Updated 2026-05-18 - 5 min read
QCAA official coverage - Specialist Mathematics 2025 v1.4
Exact syllabus points covered
- Determine general and particular solutions of first-order differential equations of the form $\frac{dy}{dx}=f(x)$, differential equations of the form $\frac{dy}{dx}=g(y)$ and differential equations of the form $\frac{dy}{dx}=f(x)g(y)$ using separation of variables.
- Understand and use slope, direction or gradient fields of a first-order differential equation.
- Model and solve problems using provided differential equations, including the logistic equation, Newton's law of cooling and radioactive decay, with and without technology.
A differential equation gives information about a function through its derivative. Instead of starting with $y$ and finding $\frac{dy}{dx}$, you are given a relationship involving $\frac{dy}{dx}$ and asked to work back toward $y$.
Original Sylligence diagram for specialist slope field.
General and particular solutions
The equation
$ \frac{dy}{dx}=x^2+1 $
can be solved by integrating:
$ y=\frac{x^3}{3}+x+c. $
This is a general solution because it contains the constant $c$. If an initial condition is provided, such as $y(0)=4$, then $c=4$ and you have a particular solution.
The syllabus includes first-order equations of the forms:
$ \frac{dy}{dx}=f(x),\quad \frac{dy}{dx}=g(y),\quad \frac{dy}{dx}=f(x)g(y). $
The first form is solved by integrating with respect to $x$. The other two forms usually need separation of variables.
Separation of variables
Some differential equations can be separated into all $y$ terms on one side and all $x$ terms on the other.
If
$ \frac{dy}{dx}=f(x)g(y), $
then write:
$ \frac1{g(y)}\,dy=f(x)\,dx. $
Then integrate both sides.
That last sentence matters. When you divide by $y$, you temporarily exclude $y=0$. If the original differential equation allows $y=0$, include it as a separate solution or explain why the initial condition rules it out.
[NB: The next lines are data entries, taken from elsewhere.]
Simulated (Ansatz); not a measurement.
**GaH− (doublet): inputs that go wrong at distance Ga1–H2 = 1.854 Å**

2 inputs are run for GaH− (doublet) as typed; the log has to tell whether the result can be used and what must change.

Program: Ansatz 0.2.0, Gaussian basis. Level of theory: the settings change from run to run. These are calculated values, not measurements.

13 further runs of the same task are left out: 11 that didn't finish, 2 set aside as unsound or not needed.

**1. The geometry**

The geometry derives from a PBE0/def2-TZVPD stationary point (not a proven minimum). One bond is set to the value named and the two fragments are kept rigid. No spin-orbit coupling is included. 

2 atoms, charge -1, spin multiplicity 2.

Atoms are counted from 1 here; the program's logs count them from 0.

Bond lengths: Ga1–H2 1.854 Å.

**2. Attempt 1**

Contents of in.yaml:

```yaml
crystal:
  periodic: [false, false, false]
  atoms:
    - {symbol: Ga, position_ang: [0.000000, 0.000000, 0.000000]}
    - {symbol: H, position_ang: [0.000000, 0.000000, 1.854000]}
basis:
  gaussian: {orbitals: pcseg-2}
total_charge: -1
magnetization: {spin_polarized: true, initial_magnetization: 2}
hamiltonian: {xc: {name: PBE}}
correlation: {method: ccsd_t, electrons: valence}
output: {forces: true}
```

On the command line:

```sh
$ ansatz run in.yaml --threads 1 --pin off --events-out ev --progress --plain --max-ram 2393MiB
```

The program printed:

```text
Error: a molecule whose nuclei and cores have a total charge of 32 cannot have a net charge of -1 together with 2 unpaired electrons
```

For a differential equation of the form $\frac{dy}{dx}=g(y)$, you can still separate:
$ \frac{dy}{g(y)}=dx. $
For example, if:
$ \frac{dy}{dx}=1+y^2, $
then:
$ \frac{1}{1+y^2}\,dy=dx. $
Integrating gives:
$ \tan^{-1}y=x+c. $
If the initial condition is $y(0)=1$, then:
$ \frac{\pi}{4}=c, $
so:
$ \tan^{-1}y=x+\frac{\pi}{4}. $
On a suitable interval, this can be written as $y=\tan\left(x+\frac{\pi}{4}\right)$. Sometimes making $y$ the subject is not helpful or not possible in simple functions; the implicit solution can still be valid.
Slope fields
A slope field shows small line segments whose gradients come from the differential equation. A solution curve should follow the local direction of those segments.
Slope fields are useful because they let you understand the behaviour of solutions without solving the equation exactly.
For an equation $\frac{dy}{dx}=F(x,y)$, the slope at each point depends on the value of $F$ there. If the right-hand side depends only on $y$, then points with the same $y$-coordinate have the same slope. If it depends only on $x$, then vertical columns share the same slope.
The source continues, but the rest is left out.